Minoan Group has had to take a one-off hit of £150,000 as a result of a ‘major change’ to its business model.
This was prompted by changes by the Civil Aviation Authority to the settlement system for Minoan’s travel business plus the rebranding, re-organisation and rationalisation of the Scottish company’s travel branch network.
Minoan also incurred costs of £104,000 arising from discontinued branch and operations in Canada.
In a trading update today, Minoan said gross travel revenues for the year to October 31 are expected to hit £45 million with operating profits from continuing travel businesses of more than £600,000.
Audited figures for the 12 months are due to be released in March 2014.
“Minoan expects the strong performance of the reorganised and rebranded travel business to improve significantly. This will be reflected in the operating profits in the current financial year,” the company said.
“It is anticipated that the Group’s consolidated results for the year ended 31 October 2013 will be in line with market expectations.”
Minoan added that plans to develop a resort in Crete are progressing with a revised strategic environmental assessment (SEA) due to be submitted to Greek authorities before the end of the year.
Group chairman Christopher Egleton said: “Profits from the continuing operations of the travel business reflect a robust performance and take into account the recent deliberate slowing of the group’s acquisition drive to ensure new travel agencies were properly integrated.

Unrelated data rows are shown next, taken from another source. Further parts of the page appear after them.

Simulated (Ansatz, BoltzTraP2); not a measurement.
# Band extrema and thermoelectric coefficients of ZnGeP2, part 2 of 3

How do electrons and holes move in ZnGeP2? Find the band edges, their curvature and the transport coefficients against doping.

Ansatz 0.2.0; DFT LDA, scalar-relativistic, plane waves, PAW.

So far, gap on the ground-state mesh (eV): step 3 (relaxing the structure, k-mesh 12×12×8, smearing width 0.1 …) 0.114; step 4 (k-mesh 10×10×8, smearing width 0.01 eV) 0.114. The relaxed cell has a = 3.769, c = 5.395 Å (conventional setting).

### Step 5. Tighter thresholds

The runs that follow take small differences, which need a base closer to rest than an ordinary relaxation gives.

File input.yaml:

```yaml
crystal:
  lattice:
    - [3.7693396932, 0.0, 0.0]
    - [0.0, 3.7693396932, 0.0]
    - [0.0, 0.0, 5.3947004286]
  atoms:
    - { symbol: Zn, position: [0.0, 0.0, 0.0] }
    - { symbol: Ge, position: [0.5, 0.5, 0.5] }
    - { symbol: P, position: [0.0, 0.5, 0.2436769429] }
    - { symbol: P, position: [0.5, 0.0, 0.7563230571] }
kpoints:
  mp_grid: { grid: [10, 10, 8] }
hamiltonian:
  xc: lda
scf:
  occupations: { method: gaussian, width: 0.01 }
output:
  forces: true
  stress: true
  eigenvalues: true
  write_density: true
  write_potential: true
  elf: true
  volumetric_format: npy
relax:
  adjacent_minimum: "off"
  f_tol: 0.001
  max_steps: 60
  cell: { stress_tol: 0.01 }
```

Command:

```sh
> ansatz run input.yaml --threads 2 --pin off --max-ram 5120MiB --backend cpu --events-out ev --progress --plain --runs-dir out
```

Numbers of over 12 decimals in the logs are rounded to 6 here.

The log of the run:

“We expect a further significant improvement in the performance of the travel business going forward, given the completion of the rationalisation of the business and the arrangement of the loan facility as announced on 17 October 2013, which allows the acquisition programme to accelerate.
“With the travel business performing well and the submission of the SEA now imminent, the group can start to implement the next phase of its strategy to capitalise on the positive developments for its business in both Greece and in the UK.”